Now, over a century later, Velázquez’s nude appears to have been damaged again.

Just before 11 a.m. on Monday, two climate activists belonging to Just Stop Oil, a British group that wants to prevent new oil and gas licensing, struck the glass that protects the painting 10 times with emergency hammers.

It was initially unclear whether they had damaged the painting. But on Tuesday, a National Gallery spokeswoman said in an emailed statement that “minimal damage has been sustained to the surface of the painting.” The work — a 17th-century representation of the Roman goddess looking at her face in a mirror, originally titled “The Toilet of Venus” — is undergoing conservation work, the statement added, and there was “no timeline” for when it would return to display.

Over the past year and a half, Just Stop Oil has made headlines through attention-grabbing stunts in British museums, including protests in which members glued themselves to John Constable’s “The Hay Wain” and threw tomato soup over Vincent van Gogh’s “Sunflowers” — two other artworks in the National Gallery collection.

This week’s action appears to be the first in which the group’s activists have actually damaged an artwork.

Several members have previously been found guilty of causing criminal damage in museums, but that was for damaging frames rather than the artworks they contained. During some of those court cases, Just Stop Oil’s activists said they had discussed their plans with art experts to ensure that the potential for harm was limited.

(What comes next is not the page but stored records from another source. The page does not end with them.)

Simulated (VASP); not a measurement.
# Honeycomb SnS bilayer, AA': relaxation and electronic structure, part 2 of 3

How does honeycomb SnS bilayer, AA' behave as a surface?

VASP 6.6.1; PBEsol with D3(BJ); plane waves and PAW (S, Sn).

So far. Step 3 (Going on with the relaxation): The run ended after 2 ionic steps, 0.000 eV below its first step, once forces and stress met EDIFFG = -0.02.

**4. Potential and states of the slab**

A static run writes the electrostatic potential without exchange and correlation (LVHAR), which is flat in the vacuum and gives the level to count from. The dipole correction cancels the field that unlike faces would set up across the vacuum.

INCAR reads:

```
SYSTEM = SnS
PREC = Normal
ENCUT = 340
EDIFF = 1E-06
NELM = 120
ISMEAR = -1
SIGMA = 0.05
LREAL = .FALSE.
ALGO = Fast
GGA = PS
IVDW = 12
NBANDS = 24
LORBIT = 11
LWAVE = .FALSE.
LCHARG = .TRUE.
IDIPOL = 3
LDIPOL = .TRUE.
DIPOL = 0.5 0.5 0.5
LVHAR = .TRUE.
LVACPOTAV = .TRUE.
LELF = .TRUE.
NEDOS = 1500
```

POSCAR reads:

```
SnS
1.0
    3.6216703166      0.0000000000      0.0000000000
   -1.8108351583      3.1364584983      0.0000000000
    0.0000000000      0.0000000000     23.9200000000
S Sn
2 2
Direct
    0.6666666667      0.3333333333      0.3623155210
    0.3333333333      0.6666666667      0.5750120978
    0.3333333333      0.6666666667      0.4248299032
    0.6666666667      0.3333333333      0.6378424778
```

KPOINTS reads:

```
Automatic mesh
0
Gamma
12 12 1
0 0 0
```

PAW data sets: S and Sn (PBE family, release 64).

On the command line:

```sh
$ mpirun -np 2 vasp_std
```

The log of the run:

On Tuesday, the National Gallery said it could not comment further on Monday’s incident or explain the exact nature of the damage. A spokesman for London’s police force said in an email that the two Just Stop Oil activists had been arrested over criminal damage, because the glass protecting the painting had been vandalized.

James Skeet, a spokesman for Just Stop Oil, said in an interview on Monday that because the Velázquez painting had been damaged before, the group’s actions were “not without precedent.” He also said the group was trying to inspire the museum to take action on climate change.